Day 2: Make the frosting and build the cake
- Beat the butter: In the bowl of a stand mixer equipped with a paddle attachment, cream the butter on medium speed until smooth.
- Gradually add in the sugar: Reduce the mixer speed to low and gradually add the 7 cups of sugar. Once it’s all added in, increase the speed to medium-low and mix until thoroughly combined.
- Add the liquid ingredients: Lower the mixer speed to low, then add the cream or milk and vanilla extract and beat until mixed.
- Whip until creamy: Mix everything together on medium speed until smooth and creamy.
- Add the remaining sugar: Reduce the mixer speed to low and add in the remaining 1/2 to 1 cup of sugar until the buttercream is as firm as you want it. Increase the mixer speed to medium and continue to beat until the mixture is frothy.
- Designate your cake layers: Arrange the still-wrapped cakes in the order you want your rainbow to appear. Choose which cakes will form the center two tiers. For our purposes, purple and blue will make the foundation of the cake, green and yellow the center, and orange and red the top two layers.

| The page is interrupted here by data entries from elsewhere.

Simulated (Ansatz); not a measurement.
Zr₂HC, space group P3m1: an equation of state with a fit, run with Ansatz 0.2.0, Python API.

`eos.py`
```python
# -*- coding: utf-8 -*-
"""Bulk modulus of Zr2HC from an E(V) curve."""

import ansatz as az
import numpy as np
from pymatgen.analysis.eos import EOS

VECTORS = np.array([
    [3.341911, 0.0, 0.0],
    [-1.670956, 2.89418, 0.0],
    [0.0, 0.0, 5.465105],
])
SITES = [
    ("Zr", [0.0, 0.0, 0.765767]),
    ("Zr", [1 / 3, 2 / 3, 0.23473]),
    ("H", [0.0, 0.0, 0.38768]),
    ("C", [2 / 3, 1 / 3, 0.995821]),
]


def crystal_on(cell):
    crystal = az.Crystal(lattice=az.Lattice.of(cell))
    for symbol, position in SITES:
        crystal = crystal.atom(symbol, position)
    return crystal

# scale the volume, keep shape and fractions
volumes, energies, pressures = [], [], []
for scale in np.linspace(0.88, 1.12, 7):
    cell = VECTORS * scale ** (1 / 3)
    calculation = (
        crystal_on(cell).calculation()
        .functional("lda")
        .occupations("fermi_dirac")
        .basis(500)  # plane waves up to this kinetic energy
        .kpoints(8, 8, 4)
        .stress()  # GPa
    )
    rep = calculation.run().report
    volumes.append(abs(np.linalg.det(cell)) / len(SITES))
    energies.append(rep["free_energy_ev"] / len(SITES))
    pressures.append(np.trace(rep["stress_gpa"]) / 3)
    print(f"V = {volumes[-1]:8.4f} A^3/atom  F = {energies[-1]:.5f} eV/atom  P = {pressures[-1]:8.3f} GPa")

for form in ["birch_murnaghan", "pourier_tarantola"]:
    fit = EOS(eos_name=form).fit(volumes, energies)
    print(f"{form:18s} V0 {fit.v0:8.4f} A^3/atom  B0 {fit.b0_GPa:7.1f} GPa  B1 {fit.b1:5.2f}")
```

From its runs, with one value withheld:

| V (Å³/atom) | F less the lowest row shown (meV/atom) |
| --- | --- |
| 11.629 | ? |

- Build the foundation of the cake: In the middle of a cake or serving dish, place a dollop of frosting. Line the cake plate with four strips of parchment paper to keep it clean while you ice it. Remove the parchment paper from the purple cake layer. If necessary, level the cake with a long, serrated knife. Level the cake and place it in the middle of the cake plate. Smooth a uniform layer of 3/4 cup frosting over top. Some crumbs may get stuck in the frosting, but don’t worry, they won’t be visible after the cake is finished. Remove the paper and level the cake after unwrapping the blue layer. Invert the blue layer on top of the purple layer, ensuring that the two cakes are as aligned as possible. Smooth a uniform layer of 3/4 cup frosting over top.
- Make the filled layers: Unwrap the green layer, leaving the parchment in place, and level if necessary. Cut a hole in the middle of the green cake layer with a 3-inch-wide round cutter and remove the little round of cake using an offset spatula. Use the parchment paper from the green cake to simply flip the green cake over the blue layer, aligning the cakes as much as possible. Take off the parchment paper. Coat the green ring with 1/2 cup frosting, avoiding the hole. Repeat unwrapping, leveling cutting a hole, and placing yellow cake on top of the green cake. Remove the paper and coat the cake with 3/4 cup frosting, including a thin layer of icing within the cake’s hole.
- Fill the cake with sprinkles: Fill the hollow with sprinkles in the green and yellow layers. Press the sprinkles in the sides and bottom of the cavity, being sure the center is quite full and packing in the sprinkles.
- Make the final layers: Remove the orange layer’s parchment and level if necessary. Align the orange layer with the other layers and place it on top of the yellow cake layer. Smooth a uniform layer of 3/4 cup frosting over top. Remove the orange layer’s parchment and level if necessary.
Invert the red layer over the orange layer and try to line the cakes as much as possible.
- Crumb coat the cake and chill: Place 1/2 of the remaining frosting on top of the cake and use an offset spatula to spread it into a thin layer on the top and sides of the cake. The icing will pick up some crumbs, but don’t worry, you’ll cover them with another thin coating of frosting shortly. 1 hour before serving, place the crumb-coated cake in the refrigerator. Set aside the remaining frosting at room temperature, wrapped in plastic wrap.
- Frost and decorate the cake: Top the chilled cake with the remaining frosting and spread into a thin, even layer on the top and sides of the cake. If desired, top with extra sprinkles.
- Cut and serve the cake: Refrigerate the cake for at least 1 hour more or even overnight before slicing and serving. To cut through the final cake, use a long, sharp knife, and be prepared for some resistance when the tip of the knife passes through the sprinkles.
- Make ahead: Bake the cake layers and set them aside at room temperature for up to one day.
- Storage: The assembled cake will keep in the fridge for up to 5 days.